PEORIA - Part of Governor Quinn's plan to get the state's finances back on track includes steep cuts to education spending. He said he will cut $400 million from schools across the state.
The Governor said he has to take more away from schools to help pay off billions of dollars in unpaid bills and the unfunded pension system.
Local educators said they have serious concerns. They said it's frustrating and disappointing that our legislators are putting the burden on our kids.
District 150 Treasurer Dr. Dave Kinney said, "We are addressing our financial needs but they are just making it much more difficult as every day goes by."
Kinney said it's unfair that education will take another hit. He said state aid is supposed to cover 80 percent of the district's budget, and the state already owes millions to Peoria schools. He said, "Over a three year period in state aid alone, we're looking at a 17 million dollar loss. It's just we've worked hard to do some things with our finances here in the district."
Now Kinney said he's faced with bridging a gap that continues to grow. The district has already closed buildings and cut staff. He said he's not sure what's next. He said, "I just find it a bit ironic that he's very clear as well as legislative that we can't put this on the taxpayers but let's shove it down onto the school district?"
For Karen Donlan, a teacher of 31 years, she said more cut backs are devastating. "First of all you just think, kind of devastation. What am I going to do now?"
She said teachers are doing their best to meet the same high standards but with fewer supplies and fewer resources. "It's frustrating. It's very frustrating but you're there for the kids and you do what you can for them."

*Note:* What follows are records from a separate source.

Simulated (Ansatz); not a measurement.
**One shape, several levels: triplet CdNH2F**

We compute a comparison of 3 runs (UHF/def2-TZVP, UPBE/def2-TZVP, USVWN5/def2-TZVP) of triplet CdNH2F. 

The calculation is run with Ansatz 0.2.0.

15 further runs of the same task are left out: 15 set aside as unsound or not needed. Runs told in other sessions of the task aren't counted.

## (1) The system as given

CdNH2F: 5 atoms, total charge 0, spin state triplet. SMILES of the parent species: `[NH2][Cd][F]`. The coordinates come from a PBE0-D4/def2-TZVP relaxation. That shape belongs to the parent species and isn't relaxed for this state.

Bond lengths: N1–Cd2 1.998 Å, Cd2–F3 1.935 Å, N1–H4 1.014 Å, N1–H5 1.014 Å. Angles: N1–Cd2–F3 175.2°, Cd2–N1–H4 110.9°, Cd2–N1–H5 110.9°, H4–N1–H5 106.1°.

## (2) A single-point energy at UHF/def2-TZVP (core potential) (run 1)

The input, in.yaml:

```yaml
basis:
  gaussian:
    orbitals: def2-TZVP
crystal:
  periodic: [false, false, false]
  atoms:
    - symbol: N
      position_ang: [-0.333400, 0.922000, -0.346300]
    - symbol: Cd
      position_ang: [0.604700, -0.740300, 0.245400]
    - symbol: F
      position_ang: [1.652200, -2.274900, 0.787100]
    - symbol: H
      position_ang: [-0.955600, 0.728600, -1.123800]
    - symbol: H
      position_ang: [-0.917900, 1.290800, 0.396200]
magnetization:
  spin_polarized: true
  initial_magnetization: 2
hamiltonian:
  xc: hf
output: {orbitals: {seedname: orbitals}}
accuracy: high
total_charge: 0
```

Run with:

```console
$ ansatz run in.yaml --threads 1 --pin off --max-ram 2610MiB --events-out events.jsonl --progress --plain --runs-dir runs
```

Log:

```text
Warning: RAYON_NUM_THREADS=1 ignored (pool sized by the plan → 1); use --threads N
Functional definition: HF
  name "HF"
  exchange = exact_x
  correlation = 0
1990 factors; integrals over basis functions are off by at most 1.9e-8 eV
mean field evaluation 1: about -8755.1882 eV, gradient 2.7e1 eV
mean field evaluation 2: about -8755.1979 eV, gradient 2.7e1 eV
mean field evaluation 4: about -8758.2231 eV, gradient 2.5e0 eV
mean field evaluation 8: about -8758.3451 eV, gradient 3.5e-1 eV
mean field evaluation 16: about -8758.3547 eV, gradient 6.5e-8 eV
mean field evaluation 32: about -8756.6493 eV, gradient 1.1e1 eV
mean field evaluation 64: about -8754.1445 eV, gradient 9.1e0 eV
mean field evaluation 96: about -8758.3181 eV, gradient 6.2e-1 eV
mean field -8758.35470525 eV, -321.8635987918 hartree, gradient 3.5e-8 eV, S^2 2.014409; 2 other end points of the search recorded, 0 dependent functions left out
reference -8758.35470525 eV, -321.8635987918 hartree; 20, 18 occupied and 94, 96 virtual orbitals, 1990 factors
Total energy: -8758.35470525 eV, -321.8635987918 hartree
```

Kinney said he doesn't have specifics yet on how much more money the district may lose and what else may be on the chopping block, but he said lawmakers need to think of the young people who are suffering because of the state's severe debt. "I get where they're coming from but somewhere here we need to figure out a path towards a little brighter future, because you can't do this on the backs of the kids and the classrooms."
Kinney is still working on a budget for next year. He said the district will have to find a way to raise its revenues in an attempt to make ends meet.